I just wanted to say BTDT - and am fact still doing it. My 5yo is a MAJOR perfectionist and it is a huge problem. Part of it is that she is also highly gifted- although I have never had her tested. So, when she makes a mistake it is as if the world came to an end. It goes well beyond her school work - which I am very lax about since she is so far ahead (approx. a 4th grade level in most subjects) - and mostly self-taught. But for example, it took her over a year to potty train. She would decide (always up to her) that she wanted to use the potty, she would be dry for a couple of days and then she would have an accident and would completely freak out and would refuse to get near a potty for months. Then we would start all over again. We had a similar problem with learning how to skate, because she fell...
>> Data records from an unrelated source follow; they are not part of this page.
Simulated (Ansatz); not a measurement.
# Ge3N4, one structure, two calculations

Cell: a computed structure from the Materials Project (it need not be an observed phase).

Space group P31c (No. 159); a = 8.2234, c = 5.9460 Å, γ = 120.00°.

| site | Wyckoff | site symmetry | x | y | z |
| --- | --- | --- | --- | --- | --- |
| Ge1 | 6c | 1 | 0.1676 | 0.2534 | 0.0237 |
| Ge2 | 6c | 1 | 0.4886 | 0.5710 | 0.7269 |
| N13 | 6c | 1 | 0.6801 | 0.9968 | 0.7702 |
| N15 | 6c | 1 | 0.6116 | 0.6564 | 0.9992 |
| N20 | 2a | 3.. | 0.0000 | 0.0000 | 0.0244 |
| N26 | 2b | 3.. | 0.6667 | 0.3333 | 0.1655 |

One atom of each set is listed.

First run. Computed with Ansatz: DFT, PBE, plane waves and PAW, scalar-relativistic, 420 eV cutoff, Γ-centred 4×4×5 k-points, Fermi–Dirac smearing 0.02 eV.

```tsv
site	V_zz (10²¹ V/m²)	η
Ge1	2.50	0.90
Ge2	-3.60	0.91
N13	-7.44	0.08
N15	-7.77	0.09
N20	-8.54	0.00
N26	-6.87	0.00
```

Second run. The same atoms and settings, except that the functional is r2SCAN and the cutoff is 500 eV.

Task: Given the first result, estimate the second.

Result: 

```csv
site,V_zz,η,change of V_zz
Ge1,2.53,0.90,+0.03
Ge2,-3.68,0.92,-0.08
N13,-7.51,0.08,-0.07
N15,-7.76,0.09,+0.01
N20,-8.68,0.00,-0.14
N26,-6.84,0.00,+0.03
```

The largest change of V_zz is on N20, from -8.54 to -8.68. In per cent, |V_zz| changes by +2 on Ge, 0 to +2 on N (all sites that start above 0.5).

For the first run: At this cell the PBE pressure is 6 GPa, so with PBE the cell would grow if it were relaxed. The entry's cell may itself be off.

You can begin to guess how many times I have told her that mistakes are how we learn and "accidents happen". I actually have hanging up on the wall now the quote "Mistakes are Opportunities to Learn" and for a while there I had a sticker chart going where if she made a mistake and didn't get upset, she got a sticker and earned prizes. And yes, most parents thought I was crazy or exaggerating, but it was extremely frustrating. Because she loves to learn, but if she made a mistake she would completely shut down and be miserable the rest of the day.

Anyway, just commiserating with you. It has definitely gotten easier in the past year or so and I really don't know if that is just an age thing, or if it is because we spent so much time working on it. Probably a bit of both. In the meantime, you may want to try to minimize the things that are causing the most problems.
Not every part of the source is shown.